As part of Marvel Comics’ new Marvel Now! initiative, long-running superhero teams sport new rosters, costumes, and motives. After the events of Avengers vs. X-Men, both teams were left reeling, but it was the X-Men who suffered the biggest loss: Professor X at the hands of team leader Cyclops. No one felt this loss more than Henry McCoy (a.k.a. “Beast”), who was also a founding member with Scott Summers.

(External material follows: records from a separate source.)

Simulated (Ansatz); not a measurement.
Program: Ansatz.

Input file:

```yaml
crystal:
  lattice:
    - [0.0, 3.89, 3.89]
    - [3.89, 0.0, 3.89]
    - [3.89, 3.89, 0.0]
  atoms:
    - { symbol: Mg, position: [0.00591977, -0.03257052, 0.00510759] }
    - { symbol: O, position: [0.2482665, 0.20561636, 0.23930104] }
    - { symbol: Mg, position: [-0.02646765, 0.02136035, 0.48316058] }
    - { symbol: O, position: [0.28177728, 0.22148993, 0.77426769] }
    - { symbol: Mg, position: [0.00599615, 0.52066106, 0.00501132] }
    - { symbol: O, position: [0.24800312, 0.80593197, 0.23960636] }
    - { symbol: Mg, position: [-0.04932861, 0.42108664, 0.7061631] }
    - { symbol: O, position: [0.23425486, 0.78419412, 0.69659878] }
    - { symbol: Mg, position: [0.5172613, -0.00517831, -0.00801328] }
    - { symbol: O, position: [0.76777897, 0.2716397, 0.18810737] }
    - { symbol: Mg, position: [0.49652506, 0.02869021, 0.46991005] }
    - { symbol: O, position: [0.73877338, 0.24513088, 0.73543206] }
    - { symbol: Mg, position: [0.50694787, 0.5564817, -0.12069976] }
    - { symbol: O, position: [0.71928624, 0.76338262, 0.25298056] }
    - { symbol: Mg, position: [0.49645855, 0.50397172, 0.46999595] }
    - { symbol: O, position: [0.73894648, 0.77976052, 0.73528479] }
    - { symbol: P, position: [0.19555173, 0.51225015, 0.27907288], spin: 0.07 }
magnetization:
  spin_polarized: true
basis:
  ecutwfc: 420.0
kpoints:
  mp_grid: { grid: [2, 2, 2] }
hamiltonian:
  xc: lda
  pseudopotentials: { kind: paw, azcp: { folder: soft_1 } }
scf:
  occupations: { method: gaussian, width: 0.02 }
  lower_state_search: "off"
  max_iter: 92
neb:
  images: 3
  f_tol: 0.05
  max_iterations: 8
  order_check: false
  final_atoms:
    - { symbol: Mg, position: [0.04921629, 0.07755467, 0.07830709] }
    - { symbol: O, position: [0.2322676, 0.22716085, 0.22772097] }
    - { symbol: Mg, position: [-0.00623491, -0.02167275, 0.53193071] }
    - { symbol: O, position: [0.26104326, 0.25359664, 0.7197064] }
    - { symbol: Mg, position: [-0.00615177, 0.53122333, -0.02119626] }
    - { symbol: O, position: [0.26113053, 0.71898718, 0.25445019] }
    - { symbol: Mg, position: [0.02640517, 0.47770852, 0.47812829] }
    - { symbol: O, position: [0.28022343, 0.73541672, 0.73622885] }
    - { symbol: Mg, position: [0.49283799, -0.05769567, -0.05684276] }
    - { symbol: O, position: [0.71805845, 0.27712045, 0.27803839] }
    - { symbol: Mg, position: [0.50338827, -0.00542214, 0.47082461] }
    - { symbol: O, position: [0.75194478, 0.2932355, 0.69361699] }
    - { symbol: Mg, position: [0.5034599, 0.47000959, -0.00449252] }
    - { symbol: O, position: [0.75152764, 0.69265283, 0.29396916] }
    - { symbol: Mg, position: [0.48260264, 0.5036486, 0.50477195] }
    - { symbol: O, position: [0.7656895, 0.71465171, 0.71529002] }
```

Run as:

Additionally, Beast keeps a secret close to his furry blue chest: he is dying. And as a super-scientist, if he cannot find a cure no one can. Except. What if there was a way for Henry McCoy to consult with the only person who could match his brains? What if Henry McCoy were to enlist the help of Henry McCoy, and what if the only person who could talk Scott Summers out of his murderous funk is Scott Summers? This mind-bending hypothetical kicks of All-New X-Men Vol. 1 (subtitled Yesterday’s X-Men—everything old is all-new again),written by superstar hit-maker Brian Michael Bendis, who left a mountain of Avengers stories and influence to freshen up Marvel’s mighty mutants. With this first volume, Bendis has already crafted what feels like a classic run, where the pages cannot turn quickly enough and the revelations compound.
In order to consult with himself, Beast does what X-Men do: he time travels. In the past, Beast finds the original X-Men and pleads with them to travel to their future to help the X-Men of present day. Plus, two Henry McCoys have a better chance at saving his/their life/lives than one. It’s heady stuff and Bendis wisely skips over the finer details of paradoxes in favor of character moments, where he excels. Beast sees a young Jean Grey, as yet untouched by the Dark Phoenix and her ultimate fate, and marvels at her youth, attitude, and beauty. Of course, yesterday’s X-Men hop aboard with Beast to the present day, where they encounter the all-new X-Men, a team weary from decades of inner mutant battles and a public who hates and fears them now more than ever.